Article from the Oct 2004 edition, Socialist Voice
John Kerry - "Bush-Lite"
WITH SUCH a popular mood of hatred for George Bush and his administration, you might expect that his Democratic opponent, John Kerry, would have no problem in trouncing him in the upcoming elections. However, his conservative, militaristic image is barely distinguishable from that of Bush, so voters haven't got much to whip up their enthusiasm.
By Daniel Waldron
Polls are showing that the candidates are neck-and-neck in the run up to the election. Events over the next weeks are likely to have a considerable impact on the outcome of the election.
The situation in Iraq is likely to be a deciding factor in the race for the Presidency. Over 1,000 American soldiers have already been killed in Iraq. This has caused concern among large layers of the American population, and now many relatives of the dead are openly calling for an immediate end to the occupation. This mood has hit Bush hard in the approval ratings, despite the fact that the corporate media has actively tried to keep body-bags out of the public eye. This is likely to create support for Kerry, who carefully criticised Bush's approach to the invasion, even though he supported it!
If the situation in Iraq continues to deteriorate and the American public sees an ongoing flow of casualties being brought home, this could have dire consequences for Bush. In the next period, we are likely to see an upsurge in terror attacks in the country, as the Iraqi resistance gathers momentum. Bush realises that Iraq will be central to the election, and that is why he is so desperate to create the illusion of real democracy and change in the country.
The state of the American economy is also likely to be a decisive factor for Bush and Kerry. After Bush's election in 2000, America went into a recessionary period, which saw the economy contract, with the loss of millions of manufacturing jobs as big business switched production to semi-colonial countries like Mexico, in order to decrease production costs and increase profits. Bush stood idly by while this happened, which caused huge discontent and a slump in his already wavering popularity.

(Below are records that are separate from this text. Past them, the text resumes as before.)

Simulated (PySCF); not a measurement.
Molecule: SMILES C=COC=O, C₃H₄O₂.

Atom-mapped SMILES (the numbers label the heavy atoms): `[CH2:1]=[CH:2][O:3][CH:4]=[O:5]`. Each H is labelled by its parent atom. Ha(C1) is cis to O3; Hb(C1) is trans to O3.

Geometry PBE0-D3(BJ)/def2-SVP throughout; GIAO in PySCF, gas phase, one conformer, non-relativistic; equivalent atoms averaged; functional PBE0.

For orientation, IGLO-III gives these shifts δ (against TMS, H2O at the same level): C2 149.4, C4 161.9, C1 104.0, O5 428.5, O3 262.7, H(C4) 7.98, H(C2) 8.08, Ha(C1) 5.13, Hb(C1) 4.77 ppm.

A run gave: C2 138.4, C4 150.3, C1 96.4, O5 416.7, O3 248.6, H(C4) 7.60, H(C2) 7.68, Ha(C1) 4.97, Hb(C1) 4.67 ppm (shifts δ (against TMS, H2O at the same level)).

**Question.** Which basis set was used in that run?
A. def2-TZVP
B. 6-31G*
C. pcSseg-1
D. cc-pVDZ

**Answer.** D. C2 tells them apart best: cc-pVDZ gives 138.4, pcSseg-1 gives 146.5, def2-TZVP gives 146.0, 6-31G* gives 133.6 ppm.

Recently, we have seen a mild recovery and a slow growth in the economy. However, it has created few jobs and brought little confidence to the working and middle classes. In Michigan and Ohio, key "battleground" states, there have been particularly heavy job losses, and polls there currently put Kerry ahead by 7%.
However, Kerry's strategy in the campaign could backfire. He has attempted to outflank Bush on national security, which could turn large numbers of people away from supporting the Democratic candidate, essentially handing the election to Bush. This would then open the way for Bush to accelerate his attacks on personal freedoms in a second term.
Also, Kerry has said that he aims to restore "fiscal responsibility" by decreasing the huge national debt that Bush has built up during his four years in office. However, it is obvious that Kerry will try to achieve this by cutting social welfare and public services. This may cause a swing against Kerry as people fear that his Presidency could mean even greater erosion of real living standards than another term with Bush.
Whether it's Bush or Kerry that emerges victorious from the November elections, one thing is sure, it will still be the interests of big business that are represented in the White House for the next four years, and not the interests of the American working class.